Having spent years learning the trade from foreign joint venture partners, there were signs last month that China’s auto makers are ready to strike out on their own as Shanghai Automotive Industry Corp (SAIC) announced plans to export own-brand vehicles.

The company, which entered into partnerships with Volkswagen AG in 1985 and then General Motors in 1997, has established itself as China's largest auto maker but has yet to sell any vehicles under the SAIC name. This is set to change as SAIC begins producing luxury cars this year based on designs for the Rover 75 it bought from the collapsed UK car maker MG Rover. Family sedans and various smaller models are set to follow by the end of 2009.

In addition to stirring up trouble with domestic rival Nanjing Automobile, which claims it bought the rights to all MG designs in a US$92.2 million deal in 2005, SAIC's export plans will put it into direct competition with VW and GM.
The company wants to start selling cars in the UK next year and expand into the rest of Europe by 2009. The Americas, Russia and the Middle East will come later. It has targeted own-brand sales of around 200,000 units per year, over 45,000 of which will be exported. More than US$1 billion has been earmarked for the project.

"This is a turning point for China's market," said Wang Xiaoqiu, general manager of the SAIC Motor Manufacturing. "We want to create our own path."

China's vehicle exports exceeded imports for the first time last year, as 172,800 vehicles, including 31,100 saloons, went overseas. This accounts for just a small proportion of the 5.7 million units produced every year by an auto industry suffering from massive oversupply in its domestic market. As a result, Chinese manufacturers are desperate to start selling abroad, with Chery and Geely both targeting the US while Jiangling Motors has started shipping vehicles to Belgium.
However, the EU and US are reluctant to see China access their auto markets when they claim there are significant barriers to foreign manufacturers making headway in China. Beijing agreed to enter into dispute settlement consultations after the EU and US lodged a complaint with the WTO at the end of March, claiming that China was violating its WTO agreements.
Under Chinese rules, auto parts making up more than 60% of the value of a car are subject to a 28% tariff, which is the same duty imposed on complete new cars.

Components making up less than that share of the vehicle's value are charged 10%. The EU and US say this forces manufacturers to source substantial amounts of components within China. If a resolution is not found within 60 days, the two sides can ask a WTO panel to rule in the dispute.
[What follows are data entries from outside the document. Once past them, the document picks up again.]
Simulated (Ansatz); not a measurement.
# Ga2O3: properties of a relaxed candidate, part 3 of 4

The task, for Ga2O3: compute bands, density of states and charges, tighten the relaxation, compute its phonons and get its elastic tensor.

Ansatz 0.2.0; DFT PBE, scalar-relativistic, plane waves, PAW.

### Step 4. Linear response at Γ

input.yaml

Sales rise in first quarter

Government reforms to boost the use of small cars saw vehicle sales rise 36.85% in the first quarter, compared to the first three months of last year. Sales reached a record high of 1.73 million units during the period, largely thanks to a surge in passenger car sales which were up 66.97% year-on-year to 855,300 units. China Association of Automobile Manufacturers spokesman Zhu Yiping said the rise was due to a central government notice urging local authorities to remove restrictions on low-emission cars such as the ban on access to city center roads. The reduction in the price of steel and a rush to buy larger vehicles ahead of the luxury car tax due to take effect on April 1 also boosted sales.

VW to boost exports

German carmaker Volkswagen was said it would sign contracts to increase exports of Chinese car parts from just US$100 million to US$1 billion by the end of the year. This fits in well with the government's goal of increasing exports of auto parts from US$5 billion to US$100 billion by 2010. But VW is expected to draw flak in Germany, where it is currently in talks with its trade unions about its production facilities, many of which have been earmarked for sale or closure. Last year the company put in new management at its joint ventures with First Auto Works and Shanghai Automotive Industry Corp in a bid to turn around the loss-making enterprises.

Luxury car tax introduced

The government will increase taxes on larger cars to 20% and target other luxuries in an effort to curb pollution and close the widening income gap. The Ministry of Finance announced that the levy on autos with an engine capacity of more than 2 liters would increase from 8% on April 1. Tax on cars with engines between 1 liter and 1.5 liters will be cut from 5% to 3%.

ABB in Shanghai move

The world's largest power network maker ABB has moved its robotics headquarters from Detroit to Shanghai to take advantage of China's emergence as a major auto market. Company chief executive Fred Kindle told a press briefing that autos were the most important market for robotics. "China has more than 120 vehicle plants and investment of US$25.5 billion in new manufacturing by [next year] will bring the capacity to 15 million units," he said. ABB has invested US$700 million in China in 25 companies and 30 offices with 8,500 employees.

Volvo to make cars in China

Ford Motor's Volvo Cars unit is to manufacture vehicles in China for the first time, the company confirmed. The Sweden-based carmaker will start producing the S40 sport sedan between June and August with partner Changan in Chongqing. After an initial startup phase, annual production will be 10,000 units – nearly double the sales of imported Volvos in China last year. The S40 will have to compete with models from manufacturers that have already established production in China, including DaimlerChrysler's Mercedes-Benz, Volkswagen's Audi and BMW.

Great Wall expands to Russia

Domestic car maker Great Wall Motor said it planned to build a plant in neighboring Russia. The company announced the construction of a full-cycle facility with an annual capacity of 50,000 units in a free economic zone in Yelabuga, Tatarstan. Russia's car market was estimated at 1.84 million units last year by auditors Ernst & Young. Sales of new foreign cars rocketed 60% to 563,400 units.